Amazon Kindle Fire HD 6 review
The Amazon Kindle Fire HD 6 is the cheapest Kindle Fire to date. As with Amazon’s other Kindle devices, the Fire HD 6 runs its own operating system and is available with or without ‘Special Offers’. This is Amazon’s fancy way of describing how it serves adverts to its Kindle eReaders and Fire tablets through the lockscreen screensavers.
Opting for the Special Offer-equipped version will save you £10 off each of the 8GB and 16GB models. Otherwise the two versions will set you back £89 and £109 respectively. The lockscreen adverts aren’t too intrusive and you do at least occasionally receive exclusive offers.

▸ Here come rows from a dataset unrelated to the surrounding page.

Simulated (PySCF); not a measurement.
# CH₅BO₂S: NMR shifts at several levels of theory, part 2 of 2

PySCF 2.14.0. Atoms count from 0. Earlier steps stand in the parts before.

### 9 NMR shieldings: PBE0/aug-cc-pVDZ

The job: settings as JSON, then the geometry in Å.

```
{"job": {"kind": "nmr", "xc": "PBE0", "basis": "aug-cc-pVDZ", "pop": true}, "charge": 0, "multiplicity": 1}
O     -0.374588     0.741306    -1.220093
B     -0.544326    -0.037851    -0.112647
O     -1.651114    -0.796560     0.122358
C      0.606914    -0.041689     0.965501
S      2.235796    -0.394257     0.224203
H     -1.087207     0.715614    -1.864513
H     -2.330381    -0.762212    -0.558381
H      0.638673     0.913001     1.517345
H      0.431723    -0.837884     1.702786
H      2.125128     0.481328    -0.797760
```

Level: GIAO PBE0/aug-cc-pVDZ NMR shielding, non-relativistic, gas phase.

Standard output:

As the name suggests, the Fire HD 6 is a 6in tablet and the smallest Fire tablet Amazon has produced. Its design takes a lot of cues from Amazon’s 2014 Kindle eReaders, such as the angular back. At a fraction shy of 11mm thick, the Fire HD 6 is surprisingly hefty for such a small device. It also weighs 290g, which is a substantial amount for something so diminutive. However, the device is nicely balanced due to its small size and you can comfortably hold it one-handed.
The HD 6 comes in an assortment of colours including Black, Citron (yellow), Cobalt (blue), Magenta and White, so you’ll be able to choose a model to suit your taste. The tablet's hard plastic rear makes the tablet feel at least as cheap as it is. This thick, heavy, plastic slate isn’t something to provoke desire, even for £80.
The Fire HD 6 has a 6in IPS panel with a 1,280x800 resolution, which equates to a pixels-per-inch figure of 252ppi. The screen was perfectly fine for reading eBooks from Amazon’s Kindle library. Text was perfectly sharp and we didn’t strain our eyes reading for long periods. E-Ink screens will always be preferable for reading, but the HD 6 works well as a device you can also use to browse the web.
The display doesn't make a brilliant first impression, as there's a huge air gap between the screen and the digitiser. This lends the tablet a distinctly retro look, robbing you of the feeling that the operating system is just below your finger, as well as making the display highly prone to reflections.
Using our calibrator, we measured the screen’s black levels at 0.42cd/m2, isn’t as deep as we’d like but fair considering the cost of the tablet. The Fire HD 6’s 82.8% coverage of the sRGB colour gamut was far more impressive, and compares favourably with that of the Tesco Hudl2. Similarly, the Fire HD 6’s 1,139:1 contrast ratio is great for a cheap tablet.
The display's vertical viewing angles are fairly narrow, though, so you really need to use the HD 6 straight on. You’ll have to adjust the screen’s brightness manually as there’s no built-in ambient light sensor, but at maximum brightness the screen is just about legible outdoors.
Inside the tablet is a quad-core 1.5GHz processor paired with 1GB of RAM. In our SunSpider browser benchmark the Fire HD 6 managed a score of 788.3ms, which is very respectable for a low-cost tablet. Amazon’s Kindle Fire tablets come pre-installed with Amazon’s own Silk browser that uses Amazon Cloud to handle some of the processing to improve web page loading performance.
In testing, we found enabling this technology gave us a marginal improvement in page loading speeds when loading the Guardian website. Gaming performance was strong, too, with a score of 6,240 in our Ice Storm Extreme test and 10,305 in Ice Storm Unlimited, which renders the 3D tests at a set resolution for comparison between tablets. You’ll get better performance from the more expensive Tesco Hudl2, but we were still impressed with the HD 6's power. Bear in mind that the choice of games from Amazon's 'Appstore' is more limited than on Google Play - see below.
Amazon has had to compromise on the Fire HD 6’s cameras, equipping it with only a VGA (640x480) front camera and 2-megapixel rear camera. Even in outdoor shots with good lighting the camera performed poorly with lots of noise and a lack of detail and sharpness. Colour saturation and accuracy were also very poor. It’s a shame as due to the tablet’s small size we felt slightly less ridiculous using it as a camera than we normally do with tablets.
Amazon has also cut costs on the tablet’s single, mono rear-facing speaker, which sounds poor. It also wasn't very loud even at maximum volume, so expect to have to use headphones while watching films or playing games.